Content of the paper:
Your paper should be a research paper investigating a work of art, or a group of works of art, or an artist, or a topic in some depth, not a broad survey, such as “Indian art” or “Song dynasty landscape painting.”
A paper should not be a summary of the textbook or class notes.
Consult at least three books or journal articles on your topic; pay special attention to recent studies, particularly those from university presses and scholarly journals. The success of the paper depends heavily on the quality of your bibliography.
One important source you can easily use to find useful scholarly articles is HYPERLINK which MSU library subscribes, and you can search for key words and download articles. For example, if you want to write a paper on an artist, you can search the artist’s name.
Do not write on topics with no connection to the course, for example, African art.
Organize your paper around your thesis (your idea, your argument, your opinion, your own understanding concerning works of art).
Your thesis or argument should not be too simple or vague; for example, “Buddhist art is great,” “Japanese architecture is influenced by Chinese architecture.”

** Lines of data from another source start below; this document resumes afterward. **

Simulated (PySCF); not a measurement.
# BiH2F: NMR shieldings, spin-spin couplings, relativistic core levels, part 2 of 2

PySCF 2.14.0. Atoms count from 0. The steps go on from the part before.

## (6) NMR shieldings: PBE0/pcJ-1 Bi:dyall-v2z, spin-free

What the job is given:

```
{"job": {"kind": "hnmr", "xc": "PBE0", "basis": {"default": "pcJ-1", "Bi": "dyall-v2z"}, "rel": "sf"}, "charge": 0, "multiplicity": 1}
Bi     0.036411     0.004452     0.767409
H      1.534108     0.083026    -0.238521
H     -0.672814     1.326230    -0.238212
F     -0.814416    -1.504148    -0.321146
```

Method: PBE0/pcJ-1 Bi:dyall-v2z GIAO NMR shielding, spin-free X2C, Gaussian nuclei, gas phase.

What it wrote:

Your thesis should be of scholarly nature ; it should not be an aesthetic statement
If you do not have a thesis or idea about an art work, you may want to write an introduction to an art work (its date, the artist, its historical background, its style, its function etc.) or a topic, or an artist. But this type of paper will not receive an A, unless you demonstrate in your paper that you are a thoughtful, careful, and serious researcher, and present your materials well.
This course emphasizes the importance of writing. It requires a paper outline with an annotated bibliography (due on 11/4) and a paper (5-7 pages, due on 11/25). The outline (one page, typed) should include your basic bibliography–at least three books or journal articles on your topic, and you should explain why you choose these sources. It must be based on solid research, demonstrated partly by your bibliography. The purpose of the outline is to help you and give you some guidance, and make sure that you are on right track: the topic is meaningful, manageable, and can contribute greatly to your knowledge and understanding of the course. The topic must be related to the materials covered or to be covered in the course or approved by the instructor.
The paper should show your independent research on a topic beyond the levels of the lectures or the textbook. A paper should include careful description, discussion, and explanation of a work of art, or a group of related works of art, or an artist, or a topic. It should not be a hodgepodge of different sources without your own synthesizing or analysis. Critical comments from the instructor are not intended to criticize you, but to improve your paper and writing skill. Late paper will not be accepted. The best papers will be recommended to participate in the Lee Scholarship competition conducted by the Asian Studies Programs.
If you use library materials, do not write on them; do not make marks on library books.
Format of the paper:
Paper based on web-information (except scholarly journals in electronic form) is not acceptable.
Purchased paper is not acceptable.
Provide page number.
Use font no. 12, double space.
Illustrations: make a copy of the art work you discuss in your paper, and if necessary, copies of other images you discuss in the paper, and attach them at the end of your paper (do not insert them in your text) as “fig. 1,” “fig. 2,” etc. Don’t cut images from books, particularly library books. For illustrations and images, you can use the Visual Resource Library.
Provide the sources of the images.
Provide footnotes for citations of sources; use correct format.
Provide a bibliography; use correct format.
Do not use cover.
Give a title to your paper.
At the beginning of your paper, you may want to write an introductory paragraph, introducing your subject, your thesis, and the structure of your paper.
At the end, you may want to write a summary.
It is an introductory course in traditional (not modern) Asian arts and cultures with the focus on greatest works of visual art. It is designed for students without any background in Asian cultures or art history. The course shows some main trends and unique characteristics of the most important cultural developments as seen certain greatest artistic monuments. The course concentrates on topics of art and history, art and religion, art and philosophy, aesthetics, style, and creative process of art. It pays special attention to cultural exchanges and common themes that ran through different areas of Asia. Meanwhile, it emphasizes indigenous traditions to highlight uniqueness of different heritages. It adopts historical and comparative perspectives to achieve an understanding of the pre-modern Asian civilizations in their own terms and from a holistic view of Asia. The goal of the course is to provide a basic framework of knowledge and images of traditional Asian arts and cultures.